This study commissioned by the DCSF explored whether data on the delivery and use of services for children in need is available, is recorded, can be accessed and could feasibly be systematically collected for the children in need census. It examined the likely quality and completeness of such data, the practical difficulties of extracting it from various management information systems (MIS) and the constraints of consent, confidentiality and data protection.

The Children in Need (CIN) Census aims to collect data on all children receiving support from Children’s Social Care Services, including children looked after, those supported in their families or independently and children subject to a Child Protection Plan. The Census provides evidence on which the DCSF can develop policy, make Spending Review bids, allocate resources to Local Authorities, understand the growth in spending on children’s services and measure their output in the National Accounts.

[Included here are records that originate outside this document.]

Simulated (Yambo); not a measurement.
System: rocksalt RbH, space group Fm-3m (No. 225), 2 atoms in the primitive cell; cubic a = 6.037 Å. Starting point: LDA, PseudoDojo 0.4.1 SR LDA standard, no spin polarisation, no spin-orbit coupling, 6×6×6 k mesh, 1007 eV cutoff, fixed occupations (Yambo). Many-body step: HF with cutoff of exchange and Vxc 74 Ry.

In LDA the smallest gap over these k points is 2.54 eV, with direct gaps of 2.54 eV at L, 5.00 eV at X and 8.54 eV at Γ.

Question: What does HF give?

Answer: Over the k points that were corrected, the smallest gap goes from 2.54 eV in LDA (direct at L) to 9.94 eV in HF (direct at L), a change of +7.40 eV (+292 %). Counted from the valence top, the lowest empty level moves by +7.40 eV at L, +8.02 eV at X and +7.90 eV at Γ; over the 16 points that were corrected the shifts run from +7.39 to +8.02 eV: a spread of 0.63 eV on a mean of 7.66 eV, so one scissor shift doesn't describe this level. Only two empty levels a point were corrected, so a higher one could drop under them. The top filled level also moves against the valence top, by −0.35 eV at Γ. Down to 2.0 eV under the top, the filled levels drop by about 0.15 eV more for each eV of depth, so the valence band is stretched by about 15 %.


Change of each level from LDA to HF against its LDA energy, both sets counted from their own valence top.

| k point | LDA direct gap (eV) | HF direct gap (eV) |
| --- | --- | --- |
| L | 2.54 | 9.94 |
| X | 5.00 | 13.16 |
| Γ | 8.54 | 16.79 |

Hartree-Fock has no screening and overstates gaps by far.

The CIN Census was suspended after 2005 but is being reintroduced in 2008-09. The present research was commissioned to discover whether the scope of the Census could be extended after 2009 to include some of the numerous additional services used by Children in Need, including those provided by or in partnership with education, youth justice, Connexions, health services and the voluntary sector.

Key points:
- This study identified and drew up working definitions for 11 additional services accessed by children in need, five of which are recommended to be included in the CIN census as a priority: Children with Disabilities; Family Support; Early Years; Special educational Need and Youth Justice.
- The principal problem is not the definitions of the services, but the myriad different ways in which the services may be named, commissioned, paid for and delivered, even within the same authority, and hence the lack of uniform recording and storage of data.
- Issues of consent and confidentiality will significantly impede most data collection from outside Children’s Social Care, but especially from health-related services such as CAMHS.
- It will not be easy to collect uniform child-level census data on most additional services and it may be necessary to consider alternative ways of collecting data to explain expenditure on these services.
- It is possible to determine that a service was provided, but very difficult to obtain an accurate measure of the volume of service provided and the cost incurred.
- The census definition of ‘Children in Need’ may need to be revised, in line with the Children Act 1989, to include the increasing number of vulnerable children accessing additional services from local authorities without a formal referral to Children’s Social Care, sometimes as a result of assessment under the Common Assessment Framework. An even wider population of children access preventive services partly or wholly funded by Children’s Social Care. The question is: should these services and these children be included in the CIN Census?
- Changes to the CIN Census after 2008-09 should be phased in gradually, giving time for consultation and for small-scale pilots to test the new provisions. Experience of implementing electronic data collections suggests that those which require changes to MIS require at least two years to implement.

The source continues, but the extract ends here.